Answers that were submitted by readers are down below.
An ethical choice is one that helps rather than harming other people, and this also applies to the people of the future. There is much concern around the world that we are burning fossil fuels at a high rate, which will affect the wellbeing of future generations in a couple of ways:
Because these effects progress slowly, nations have traditionally procrastinated doing much about it. Technologies for renewable, sustainable energy have existed since long ago. Consider, for example, that the solar cell was invented in the 1800s and first produced commercially in 1955.
Adoption of this and other sustainable energy sources has occurred gradually, but they still make up only a small fraction of the worldwide power supply.
Progress has been too slow. Projections of only a few decades out show significant undesirable consequences. If we procrastinate to next year, and next year we procrastinate to the year after that, and of course next year again (because any given year is negligible overall), what will be the result? Logically, the solution to procrastination is to do something about it now.

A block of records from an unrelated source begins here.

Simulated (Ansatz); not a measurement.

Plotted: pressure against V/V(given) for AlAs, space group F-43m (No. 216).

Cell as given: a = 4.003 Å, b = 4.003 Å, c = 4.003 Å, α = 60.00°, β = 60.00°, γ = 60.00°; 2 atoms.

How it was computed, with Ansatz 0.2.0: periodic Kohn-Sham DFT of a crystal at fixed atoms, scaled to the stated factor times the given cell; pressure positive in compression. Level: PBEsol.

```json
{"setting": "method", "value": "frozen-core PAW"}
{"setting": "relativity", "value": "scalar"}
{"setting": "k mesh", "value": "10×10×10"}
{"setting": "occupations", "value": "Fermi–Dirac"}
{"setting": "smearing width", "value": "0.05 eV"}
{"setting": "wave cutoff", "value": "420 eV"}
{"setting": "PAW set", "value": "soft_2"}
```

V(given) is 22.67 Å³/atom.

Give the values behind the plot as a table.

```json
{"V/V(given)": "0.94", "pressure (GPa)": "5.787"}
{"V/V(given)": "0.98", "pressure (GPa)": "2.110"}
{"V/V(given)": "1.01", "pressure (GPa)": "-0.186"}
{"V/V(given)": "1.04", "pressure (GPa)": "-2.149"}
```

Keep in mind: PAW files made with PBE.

It's easy to blame the big corporations, but it is people who buy the products, and our own homes and cars that use much of the fossil fuels. So, we are looking for ideas from individuals about actions you can take, that you know about, or you have taken, that are practical steps that can be done immediately.
Posted: 2 Nov 2019
I replaced most of the incandescent lights in my home with LED lights. Incandescent lights give off both heat and light, which is a waste of energy when I want only light. In winter, adding heat into my house doesn't matter, but in summer or for outdoor lights, LED lighting is definately better!
Posted: 5 Nov 2019
Don't leave your car idling when stopping to pick someone up at a school or workplace! There is a temptation to do that in cold weather, to keep the car warm, but it wastes fuel and adds unnecessarily to global warming. Your car will stay warm enough if you turn it off for a few minutes while you wait.
Posted: 7 Nov 2019
Solar panels are a great idea for reducing environmental impact. Now, of course, it takes energy in many forms, to produce the panels, from mining for the minerals, to manufacture of the plastics that make up the panels. How do we know that the energy produced by the panels will exceed that taken to produce them? One way to think of this is that the price of the inputs tells us. If you can install solar panels and save money, then it must be that solar panels are energy plus in that they cost less than alternate forms of energy generation. Since that is the case, solar panels are a good thing.
Another issue is how much C02 is being produced? Do solar panels lower the entire C02 budget of the atmosphere compared to other forms of generating that energy. If C02 is taxed with carbon tax, then calculation reduces again to what is economically better. Since the bulk of energy production is still fossil fuel, even without C02 tax, simply economics suggests that solar panels help reduce carbon emissions. All this suggests that the process can bootstrap. At some point, renewal energy will dominate, and carbon emissions could potentially go to zero for the production of solar panels.